Configuration basics#

Ablator embraces a versatile configuration system that configures every facet of the training process of machine learning models, covering not only the model architecture but also the training environment.

Think of this configuration system as a blueprint for crafting experiments. By leveraging this system, Ablator orchestrates the creation and setup of experiments, seamlessly integrating the necessary configurations. Furthermore, Ablator offers the flexibility to dynamically construct a hierarchical configuration through composition.

You have the choice to override settings either by using Python named arguments, by yaml configuration files, or by using dictionaries. In this tutorial, we will explain all configuration-related concepts in Ablator. We will also demonstrate all necessary steps to configure an experiment in Ablator (named arguments method). Delve into this section of this tutorial to gain insights into implementing the latter two approaches.

Configuration categories#

In ablator, configurations are divided into different categories, these include:

Model configuration (or model config).
Training configuration (or training config/ train config).
Optimizer and Scheduler configuration (or optimizer config and scheduler config).
Running configurations (or run configuration/ running config/ run config), either for training a single prototype model or training multiple models in parallel.

These configuration classes will be used together to configure an experiment.

Model Configuration#

Model configuration is required when creating the run configuration (RunConfig.model_config and ParallelConfig.model_config). This configuration class is used to define hyperparameters specific to the model of interest. By default, it does not have any attribute, instead, we typically inherit from this and add custom attributes for each of the hyperparameters specific to our models. Later, you will use this configuration to construct the model.

There are 2 steps that are required after defining a model config class for your model:

Pass the model config to the main model’s constructor so you can construct the model using the attributes that’s defined in the config.
Create a custom running configuration class and update model_config class type to the newly created model config class.

Note

Ablator requires the model’s forward function to return two objects: one dictionary of model’s batched output (e.g. labels, predictions, logits, probabilities, etc.), and the other is the loss value. Notice that these values must be tensors. You also have the choice to return None for either of the values, depending on the use case.

When writing forward method of the main model, ablator requires that you return 2 outputs in the following order:

dictionary of model’s batched output (e.g. labels, predictions, logits, probabilities, etc.), e.g. {"y_pred": <model prediction>, "y_true": <true labels>}.
Loss value. Here the loss value will be considered an auxiliary metric that will be recorded for later analysis (e.g. tracking loss with Tensorboard).

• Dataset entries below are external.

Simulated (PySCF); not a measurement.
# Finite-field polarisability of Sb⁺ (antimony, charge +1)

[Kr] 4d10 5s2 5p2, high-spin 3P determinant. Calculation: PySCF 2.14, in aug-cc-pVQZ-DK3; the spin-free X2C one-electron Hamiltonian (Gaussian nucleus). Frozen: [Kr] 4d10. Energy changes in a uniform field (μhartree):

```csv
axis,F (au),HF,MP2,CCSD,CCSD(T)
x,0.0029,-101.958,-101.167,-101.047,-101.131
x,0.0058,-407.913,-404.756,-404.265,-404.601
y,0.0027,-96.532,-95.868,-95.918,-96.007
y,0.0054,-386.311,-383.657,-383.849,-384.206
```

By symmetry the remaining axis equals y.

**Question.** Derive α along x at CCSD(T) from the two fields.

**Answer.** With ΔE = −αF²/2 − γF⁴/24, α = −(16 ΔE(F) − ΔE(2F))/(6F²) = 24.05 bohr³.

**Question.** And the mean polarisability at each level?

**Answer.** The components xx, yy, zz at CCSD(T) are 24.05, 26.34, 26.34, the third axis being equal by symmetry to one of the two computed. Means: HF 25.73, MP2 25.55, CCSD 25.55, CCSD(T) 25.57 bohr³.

In addition, you can create a search space over these parameters for your ablation experiment. A sample use case for this is when you want to test different values for model size, number of layers, activation functions, etc. You can do this by creating a search space via SearchSpace class for the hyperparameters that you have defined in the model config. Refer to the Ablation experiment tutorial for more details.

Training Configuration#

This configuration class defines the training setting (e.g., batch size, number of epochs, the optimizer to use, etc.). Two important attributes to metion are optimizer_config and scheduler_config. As the names suggest, they configure the optimizer and scheduler to be used in the training process.

Parameter	Usage
dataset (``str``)	dataset name. maybe used in custom dataset loader functions.
batch_size (``int``)	batch size.
epochs (``int``)	number of epochs to train.
optimizer_config (``OptimizerConfig``)	optimizer configuration.
scheduler_config (``Optional[SchedulerConfig]``)	scheduler configuration.

Training configuration is required when creating the run configuration (RunConfig.train_config or ParallelConfig.train_config)

Optimizer and Scheduler Configurations#

By default, Abaltor takes care of creating the optimizer (and optionally the scheduler) for training models. Thus, you also need to configure them so ablator knows which optimizer to pick.

OptimizerConfig is used to configure the optimizer for the training process. Currently, we support SGD optimizer, Adam optimizer, and AdamW optimizer.

SchedulerConfig, on the other hand, can be used to configure the learning rate scheduler for the training process. Currently, we support StepLR scheduler, OneCycleLR scheduler, and ReduceLROnPlateau scheduler.

Both of these config classes have similar arguments:

Parameter	Usage
name (``str``)	The type of the optimizer or scheduler, this can be any in `['sgd', 'adam', 'adamw']` for optimizers and in `['none', 'step', 'cycle', 'plateau']` for schedulers.
arguments (``OptimizerArgs``)	The arguments for the scheduler or optimizer, specific to a certain type of scheduler or scheduler. For opimizer, MUST include an item for learning rate, e.g. `{"lr": 0.1}`

The table below shows possible arguments can be defined for each type of optimzer:

Optimizer type	Arguments
sgd	`weight_decay` (defaults to 0.0): Weight decay rate`momentum` (defaults to 0.0): Momentum factor
adam	`betas` (defaults to (0.9, 0.999)): Coefficients for computing running averages of gradient and its square.`weight_decay` (defaults to 0.0): Weight decay rate.
adamw	`betas` (defaults to (0.9, 0.999)): Coefficients for computing running averages of gradient and its square.`eps` (defaults to 1e-8): Term added to the denominator to improve numerical stability.`weight_decay` (defaults to 0.01): Weight decay rate.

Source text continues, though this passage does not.